Tonight, student performers will take one last bow at Quadzilla before the grind of finals hits. The music festival, organized by Bowdoin Music Collective (BMC), will feature 10 student acts along with art projects by the Art Club and food provided by Residential Life.

Quadzilla is BMC’s biggest event and offers bands to showcase the fruits of a year’s practice. Despite its short history, it is considered a tradition among club members. 

“Since BMC has only been around for four years, our traditions are being formed as we go along. This is one of the ones we’re most excited about,” said Nate Joseph ’13, BMC co-president. 

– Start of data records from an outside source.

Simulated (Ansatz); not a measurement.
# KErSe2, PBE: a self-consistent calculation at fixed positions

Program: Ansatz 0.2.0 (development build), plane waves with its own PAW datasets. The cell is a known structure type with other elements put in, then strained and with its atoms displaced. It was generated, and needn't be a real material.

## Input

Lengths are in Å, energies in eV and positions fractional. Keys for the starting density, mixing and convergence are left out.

Although Quadzilla immediately follows Ivies, the mood of the concert feels a little different to the students who attend. Dave Raskin ’13, co-president of BMC, believes this is because it is more focused on the art of the performances.

“People have described it to me as ‘hipster Ivies,’” said Raskin. “I think there is a degree of open-mindedness about this kind of outdoor celebration that’s not necessarily present at the Ivies concert.”

BMC expects a large student turnout, especially given the sunny weather forecast.

“We’ve generally seen consistently close to a couple hundred people out on the Brunswick Quad hanging out,” said Raskin. “There’s generally a pretty decent sized chunk of people right in front of the stage watching the acts.”

Even with such high attendance, the performers are not too worried about the event.

“Even though there tend to be a lot of people there, it’s still [not], I don’t think, the most high pressure environment, just because everyone’s hanging out and having a good time,” said Joseph.

Quadzilla comes at the time of the year when bands are beginning to crystallize their sound.

“This is always a fun time of the year because all the bands have really had a chance to work on their material,” Joseph said. “Oftentimes the Quadzilla set is the culmination of what bands have been working on all year.” 

The festival will include both cover songs and original songs with each band playing a 15-minute set. Some acts, like Ivies-opener Phar\os, and campus favorites like Suck my NESCAC and the NARPS are well established. For students who missed the Battle of the Bands performances, the two runner-ups, Treefarm and Circus, will be playing as well. 

Newer acts, many of which formed at the Build-A-Band Workshop held earlier this semester, will also perform. According to Tom Keefe ’14, one of next year’s BMC co-presidents, the bands are well prepared for their performances.

“We’ve all played before,” he said. “So, it’s not things that they haven’t seen. It’s really just practice, figuring out what set you want to play and making sure that you can play everything right.”

Students can expect to hear an array of different music styles. The acts range from folk to pop to electronic. 

“Not since my freshman spring have I seen so many bands active on campus,” said Raskin.

Quadzilla has always been an event that takes more planning and coordination than the other more informal events throughout the year. Compared to past Quadzillas, BMC has made the event bigger by collaborating with the Art Club to provide fun art projects.

“In addition to a collaborative art project, we’re going to have art club members there painting faces and bodies to kind of let the art move around the space, so to speak,” said Raskin. “I like to think that it will be the same thing but smoother, maybe a bit more incorporated.”

For outgoing co-presidents Joseph and Raskin, planning for this event has been a way to slowly hand over responsibility to incoming co-presidents Keefe and Sam Roberts ’14.

“As the year’s gone on I’ve been having to do less and less because members of the BMC have been doing more and more,” said Raskin. “It’s less stressful than other previous events.”

Although BMC has been a huge part of his Bowdoin experience, Joseph said he is confident that he and Raskin are leaving the organization in good hands.

“I’m really happy to see that the club is still running strong, and I think next year’s presidents will do a great job continuing what we’ve built,” he said.